The bottom-up aggregation process is expressed as:

\begin{array}{l} N_{4} = B_{4^{'}} ([C_{d} (P_{3}), P_{4}]) \\ N_{5} = H ([D (N_{4}), P_{5}]) \end{array}

(5)

where

C_{d} (\cdot)

denotes a downsampling convolution,

D (\cdot)

denotes the SCDown operation, and

H (\cdot)

denotes the C2fCIB-based fusion operation. Finally, the output of CCFM is given by:

O = \{P_{3}, N_{4}, N_{5}\}

(6)

Here,

P_{3}

,

N_{4}

, and

N_{5}

are used as the multiscale output features for the subsequent detection head.

The original CCFF module in RT-DETR is designed for the efficient hybrid encoder of a Transformer-based detector. However, the feature flow of RT-DETR is different from the Feature Pyramid Network (FPN) and Path Aggregation Network (PAN) style neck structure of YOLOv10n. Therefore, directly applying the original CCFF structure to YOLOv10n may not fully match the feature propagation pattern of the YOLO neck.

To address this issue, this study redesigns the cross-scale fusion strategy inspired by CCFF according to the neck structure of YOLOv10n and proposes CCFM. As shown in Figure 5, CCFM takes three multiscale feature maps as inputs and follows a bidirectional feature fusion process. In the top-down path, high-level semantic features are progressively upsampled and concatenated with lower-level features to enhance fine-grained spatial details. The concatenated features are refined using lightweight C2f modules. In the bottom-up path, the fused high-resolution features are downsampled and aggregated with deeper features to strengthen semantic consistency. Conv, C2f, SCDown, and C2fCIB are used as the main lightweight fusion components. Specifically, Conv is used for channel adjustment and local feature transformation, C2f is used for feature refinement after concatenation, SCDown is used for efficient downsampling, and C2fCIB is used to enhance high-level feature aggregation before prediction. The final outputs of CCFM are three multiscale feature maps, which are sent to the subsequent detection head.

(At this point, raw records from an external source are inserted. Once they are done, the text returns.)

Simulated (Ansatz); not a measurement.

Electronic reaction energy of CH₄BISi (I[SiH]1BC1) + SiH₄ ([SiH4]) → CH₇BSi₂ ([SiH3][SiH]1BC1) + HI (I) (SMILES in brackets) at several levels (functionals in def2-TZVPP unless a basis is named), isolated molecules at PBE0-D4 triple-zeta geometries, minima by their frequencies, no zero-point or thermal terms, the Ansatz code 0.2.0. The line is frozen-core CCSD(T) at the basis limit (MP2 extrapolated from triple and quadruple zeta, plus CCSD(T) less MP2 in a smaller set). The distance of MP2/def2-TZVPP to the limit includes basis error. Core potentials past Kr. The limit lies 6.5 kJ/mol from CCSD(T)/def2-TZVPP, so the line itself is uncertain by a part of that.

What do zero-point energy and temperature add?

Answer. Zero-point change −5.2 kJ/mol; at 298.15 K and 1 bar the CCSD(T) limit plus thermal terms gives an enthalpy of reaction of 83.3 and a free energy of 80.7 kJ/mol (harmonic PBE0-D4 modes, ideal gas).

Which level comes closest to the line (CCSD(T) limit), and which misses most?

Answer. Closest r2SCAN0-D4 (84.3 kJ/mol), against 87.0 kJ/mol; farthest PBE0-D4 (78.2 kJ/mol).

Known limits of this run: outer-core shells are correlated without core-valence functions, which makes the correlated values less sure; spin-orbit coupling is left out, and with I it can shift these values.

Compared with the original CNN-based Cross-scale Feature Fusion module in RT-DETR, the proposed Compact Cross-scale Feature Fusion Module introduces three structural changes to adapt the fusion process to the FPN and PAN style neck of YOLOv10n. First, the cross-scale fusion path is reorganized into a bidirectional top-down and bottom-up structure, so that high-level semantic features and low-level spatial details can be fused more effectively. Second, Conv, C2f, SCDown, and C2fCIB are used as lightweight fusion components instead of directly adopting the original CCFF block, which improves compatibility with the YOLOv10n neck and reduces redundant computation. Third, considering the scale variation and irregular appearance of wind turbine blade defects, CCFM strengthens the integration of low-level edge information and high-level semantic representations. This design is beneficial for representing Crack, Oil leakage, and Peel defects with different shapes, textures, and spatial scales. Therefore, CCFM inherits the efficient cross-scale fusion idea of CCFF while improving its adaptability to the lightweight YOLOv10n framework and the specific defect characteristics of wind turbine blade images.

2.4. ELA

After backbone feature extraction and neck-based multiscale fusion, the model obtains feature maps containing both semantic and spatial information. However, under lightweight design constraints, these fused features may still show weak responses to critical defect regions and limited sensitivity to fine-grained defects, which can degrade detection accuracy. This issue is particularly evident in wind turbine blade defect detection, where Crack defects are usually small and fine-grained, while Oil leakage and Peel defects may show irregular shapes and variable spatial distributions.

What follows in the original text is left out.